AHC: Coptic separatism

With a POD after 1900 what conditions have to be met for there to be a popular and enduring nationalist movement amongst the Copts of Egypt? Would it be possible, this late in history, to carve out a Coptic state in southern Egypt?
 
With a POD after 1900 what conditions have to be met for there to be a popular and enduring nationalist movement amongst the Copts of Egypt? Would it be possible, this late in history, to carve out a Coptic state in southern Egypt?
More Copts would help :) but difficult to do that with a POD post-1900...
 
Maybe the Muslim Brotherhood takes over Egypt and creates a religion-based state, and the Copts decide that this doesn't bode well for their safety and freedom(can't imagine why!), and start agitating for independence?

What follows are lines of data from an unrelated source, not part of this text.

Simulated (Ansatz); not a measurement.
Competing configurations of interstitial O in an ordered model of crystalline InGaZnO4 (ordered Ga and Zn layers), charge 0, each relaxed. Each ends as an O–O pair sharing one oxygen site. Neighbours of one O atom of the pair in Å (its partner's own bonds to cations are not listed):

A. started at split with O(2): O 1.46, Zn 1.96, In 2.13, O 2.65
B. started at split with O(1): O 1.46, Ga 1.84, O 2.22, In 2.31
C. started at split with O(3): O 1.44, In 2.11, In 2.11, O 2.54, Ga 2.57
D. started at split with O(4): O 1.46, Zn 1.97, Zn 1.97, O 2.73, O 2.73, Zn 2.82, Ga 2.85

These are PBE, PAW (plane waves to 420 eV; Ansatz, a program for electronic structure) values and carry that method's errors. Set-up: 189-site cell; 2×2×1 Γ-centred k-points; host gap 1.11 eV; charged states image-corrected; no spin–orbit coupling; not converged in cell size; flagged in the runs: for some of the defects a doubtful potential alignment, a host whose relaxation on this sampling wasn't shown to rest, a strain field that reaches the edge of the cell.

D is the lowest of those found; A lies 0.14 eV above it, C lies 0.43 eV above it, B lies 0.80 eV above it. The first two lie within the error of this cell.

But I still think external geopolitical forces would play a major role. What would the various big-power players(eg. USA, USSR/Russia) think of Cairo Vs. The Copts? And would anyone be willing to intervene(economically if not militarily) on one side or another?
 
Perhaps the POD would need to be some time before the 1922 recognition of Egypt's independence from the United Kingdom. Maybe a different World War I could see the Ottomans regain control of the region. Unsure how to develop the scenario from there.
 
How would this work, though? On what territory, considering the Copts are spread all over Egypt and afaik aren’t a majority in any single region?
 
It is not clear to me how Coptic separatism could even work, given the lack of substantial Coptic-majority territories that could cohere into a viable Coptic state and the identification of Copts as Egyptians.
 
Just thinking about the requirements of the POD, I think that you would need an Egypt that not only ended up getting fully colonized—no mere protectorate—but ended up seeing a national identity evolve on sectarian lines. It would be impossible, perhaps, for any Christians to be seen as Egyptian. A departing imperial power might well try to resettle the Copts, concentrating them in a particular convenient area perhaps. The Sinai? Alexandria?
 
Just thinking about the requirements of the POD, I think that you would need an Egypt that not only ended up getting fully colonized—no mere protectorate—but ended up seeing a national identity evolve on sectarian lines. It would be impossible, perhaps, for any Christians to be seen as Egyptian.
Sectarian/ethnic. The Copts are not Arabs, which made some difficulty in the United Arab Republic, even though Nasser was secularist.
A departing imperial power might well try to resettle the Copts, concentrating them in a particular convenient area perhaps. The Sinai? Alexandria?
Sinai plus the west bank of the Suez Canal? The latter is actually a populated region with three large cities, and is separated from the Nile valley and delta by desert.
 
Copts don't make up a majority anywhere and are both military and political weak . The terrain of the country is not conductive to be divided. On top of this, Copts are bounded to any dominate secular movement in Egypt due the alternative being Islamists.
 
Copts are Arabs, Islam isn’t a requirement to be an Arab.
No. But descent from the migrants out of Arabia is.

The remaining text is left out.